Shelter says it received 85,000 complaints about rogue landlords in 2012. Many neglect their properties and, as a result, around 1.4 million houses do not meet the basic standard of being a decent home. The other major problem faced by renters is the length of tenancy agreements. Renters rarely get a contract for longer than 12 months, after which they can be evicted by their landlord without reason with only two months’ notice.

WHAT YOU CAN DO TO SPRING THE TRAP

It’s easier said than done, but the best way of escaping is to save, save, save to raise the biggest deposit possible. It may sound drastic but the easiest way of doing this is to move in with parents or family for a fixed period. Even one to two years could make a difference.

Over a year you could save £8,856 by skipping the average £738 a month rental payment paid in England and Wales. This, of course, assumes your family has the space and is willing to take on you and your family rent-free. If you are saving for less than five years it is pointless risking your cash on the stock market. Instead, save in bank accounts paying the best rates of interest. Although it won’t be much, it’s better than nothing.

The best Cash Isa is with Tesco at 2 per cent. The best savings account is Sainsburys’ eSaver Special at 1.24 per cent (1.55). Since the credit crunch, banks have made it harder for everyone to get a mortgage, but if you can rustle up at least a 5 per cent downpayment you can still climb on to the housing ladder.

Be aware, though, that interest rates can be eye-wateringly expensive, making your mortgage more costly. Also remember, even a small drop in house prices could put you in negative equity.

The best five-year deal is with Leeds BS at 5.39pc with a £999 fee. Monthly payments on £150,000 are £911 and the total cost is £55,659. For those able to raise a 10 per cent downpayment, things are a little better. Nottingham BS has a five-year fixed rate deal at 4.39 per cent with a £299 fee. Monthly payments on £150,000 are £824 and total cost is £49,739.

If you want a new home you could consider taking out a loan through the Government’s Help To Buy scheme. It allows you to buy a new build property worth up to £600,000 with a 5 per cent deposit and a 20 per cent equity loan. Because you have the equivalent of a 25 per cent deposit, the mortgage rates you are offered are generally cheaper.

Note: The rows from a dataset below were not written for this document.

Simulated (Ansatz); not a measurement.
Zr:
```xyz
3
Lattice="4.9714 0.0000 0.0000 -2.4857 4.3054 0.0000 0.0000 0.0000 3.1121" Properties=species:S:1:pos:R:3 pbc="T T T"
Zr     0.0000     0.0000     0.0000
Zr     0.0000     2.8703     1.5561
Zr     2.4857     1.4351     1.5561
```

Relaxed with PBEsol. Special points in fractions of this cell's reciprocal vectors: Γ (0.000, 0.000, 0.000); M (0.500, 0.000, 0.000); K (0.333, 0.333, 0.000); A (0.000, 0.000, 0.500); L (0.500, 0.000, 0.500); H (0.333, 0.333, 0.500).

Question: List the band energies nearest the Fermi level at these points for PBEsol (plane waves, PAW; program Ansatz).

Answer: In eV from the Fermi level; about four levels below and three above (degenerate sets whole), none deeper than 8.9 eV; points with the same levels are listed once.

The catch is that you repay the loan by handing over 20 per cent of the value of your home when you sell. It may be worth waiting until January when the second stage of the Help To Buy scheme is rolled out. This is a £130 billion mortgage guarantee scheme which could see the market flooded with 500,000 cheap loans for those with as little as a 5 per cent deposit on any property worth up to £600,000. Unlike the first part, you do not need an equity loan. Those unable to save could turn to friends or family.

Aldermore Bank will allow homebuyers to borrow 100 per cent of the property’s purchase price, without putting down a cash deposit. However, a guarantor (usually a parent) must be willing to have a charge on 25 per cent of their own property for ten years. It’s three and two year fixed-rate deals charge interest at 5.48 per cent with a £1,298 fee, giving monthly repayments of £919 on a £150,000 loan.

...so if that bloke will be in his mid 80s before he'll be able to pay off that mortgate (if he ever manages to get one)....doesn't sound like he'll be likely be able to overpay at the moment either ...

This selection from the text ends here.